AXA is urgently calling on the government to be clear about its plans for the UK’s flood defence strategy and future funding to ensure that households in flood-prone areas continue to be protected.
With the forthcoming Comprehensive Spending Review it is still not clear where the money will come from to implement the ‘Flood and Water Management Act’ (FWM), which passed into law just before the General Election. Uncertainty remains on how deep cuts to funding on flood defences might be, while the risk of flooding is set to increase as the UK experiences more frequent and extreme weather events. AXA managing director of claims, David Williams, is arguing that a long-term plan and early enactment of the remaining Pitt proposals are now essential.
In its presentation at the Conservative Party Conference on Tuesday 5th October, AXA will underline that without this certainty, insurers will find it hard to continue to provide affordable cover to those living in flood-prone areas once the insurance industry’s ‘Statement of Principles’ comes to an end in 2013.
‘The Statement of Principles’ agreement obliges insurers to provide cover as long as the government continues to invest in an adequate flood defence programme.
Unlike much of Europe, the UK benefits from an almost unique system of flood insurance whereby ABI members have committed to continue to offer flood insurance for domestic properties and small businesses as a feature of most standard policies.
Mr Williams comments: “The UK is at a crossroads. If funding for ongoing flood defences and mitigation cannot be guaranteed, or a risk-sharing approach cannot be agreed when the Statement of Principles finishes, it could potentially result in householders in high risk areas being faced with significant increases in insurance costs, or difficulty in finding suitable cover at all.”

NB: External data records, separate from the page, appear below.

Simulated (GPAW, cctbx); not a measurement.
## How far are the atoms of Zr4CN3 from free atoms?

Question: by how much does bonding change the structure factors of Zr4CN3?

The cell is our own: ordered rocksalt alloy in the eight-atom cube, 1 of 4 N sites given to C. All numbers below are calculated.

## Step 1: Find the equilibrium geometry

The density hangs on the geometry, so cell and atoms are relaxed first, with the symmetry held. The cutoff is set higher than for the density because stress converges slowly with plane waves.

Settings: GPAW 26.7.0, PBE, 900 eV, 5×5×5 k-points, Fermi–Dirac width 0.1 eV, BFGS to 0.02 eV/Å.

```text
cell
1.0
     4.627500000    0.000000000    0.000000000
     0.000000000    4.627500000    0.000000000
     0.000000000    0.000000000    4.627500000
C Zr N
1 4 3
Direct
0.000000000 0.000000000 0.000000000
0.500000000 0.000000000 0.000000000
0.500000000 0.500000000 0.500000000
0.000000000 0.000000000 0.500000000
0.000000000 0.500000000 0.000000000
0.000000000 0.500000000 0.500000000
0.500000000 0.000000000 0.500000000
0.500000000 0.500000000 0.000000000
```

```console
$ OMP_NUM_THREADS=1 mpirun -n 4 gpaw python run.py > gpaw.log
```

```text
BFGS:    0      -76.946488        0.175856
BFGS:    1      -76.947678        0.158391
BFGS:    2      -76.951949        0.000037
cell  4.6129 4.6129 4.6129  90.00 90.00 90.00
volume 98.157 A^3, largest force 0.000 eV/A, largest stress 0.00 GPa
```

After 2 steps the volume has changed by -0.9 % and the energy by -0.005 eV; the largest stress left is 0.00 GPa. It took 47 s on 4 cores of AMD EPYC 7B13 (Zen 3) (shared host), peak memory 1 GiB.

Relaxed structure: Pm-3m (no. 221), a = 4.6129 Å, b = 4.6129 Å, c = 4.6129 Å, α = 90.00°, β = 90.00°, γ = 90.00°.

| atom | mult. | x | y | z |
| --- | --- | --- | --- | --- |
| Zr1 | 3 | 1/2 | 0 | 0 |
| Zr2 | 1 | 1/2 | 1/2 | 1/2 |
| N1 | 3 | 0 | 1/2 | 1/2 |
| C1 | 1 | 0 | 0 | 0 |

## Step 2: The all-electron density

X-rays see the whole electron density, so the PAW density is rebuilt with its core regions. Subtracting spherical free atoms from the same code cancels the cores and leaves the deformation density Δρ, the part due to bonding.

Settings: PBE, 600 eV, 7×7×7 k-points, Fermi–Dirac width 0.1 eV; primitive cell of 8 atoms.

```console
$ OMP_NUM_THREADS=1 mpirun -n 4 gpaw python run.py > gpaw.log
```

Any new, risk-sharing scheme would need to involve insurers, reinsurers, government, businesses, communities and individuals. Many householders do not realise that flood insurance is heavily subsidised and discounted due to distortion in the insurance market brought about by the Statement of Principles. People in low risk flood regions are subsidising those living in higher risk regions. Recent AXA research highlights that householders are unaware of the true cost of flood protection, or of the risks to their insurance cover with the ending of the Statement of Principles. AXA’s research shows that over three-quarters of households (77%) living in higher risk flood regions were not aware that their insurance premiums were being subsidised by those living in a low risk region.
At the same time less than one in five householders living in a higher risk flood region thought their premium would need to rise by 40% to avoid any subsidisation: recent ABI research suggests that home insurance for those at significant risk of flooding is under-priced by 165%.
However, more than six in ten (62%) said that people who live in higher risk flood regions ‘should expect to have access to affordable flood insurance’. If they are to continue to retain this benefit, the question is who will pay? Interestingly just over half (57%) would be willing to pay an extra 50% on their insurance premium.
The need for certainty from government can only become more urgent. Many areas of the UK continue to face serious flood risk, highlighted by the recent substantial UK flood events including Boscastle (August 2004), Carlisle (January 2005), Hull & South Yorkshire (June 2007), large parts of the South West of England (June/July 2007), and Cumbria (November 2009).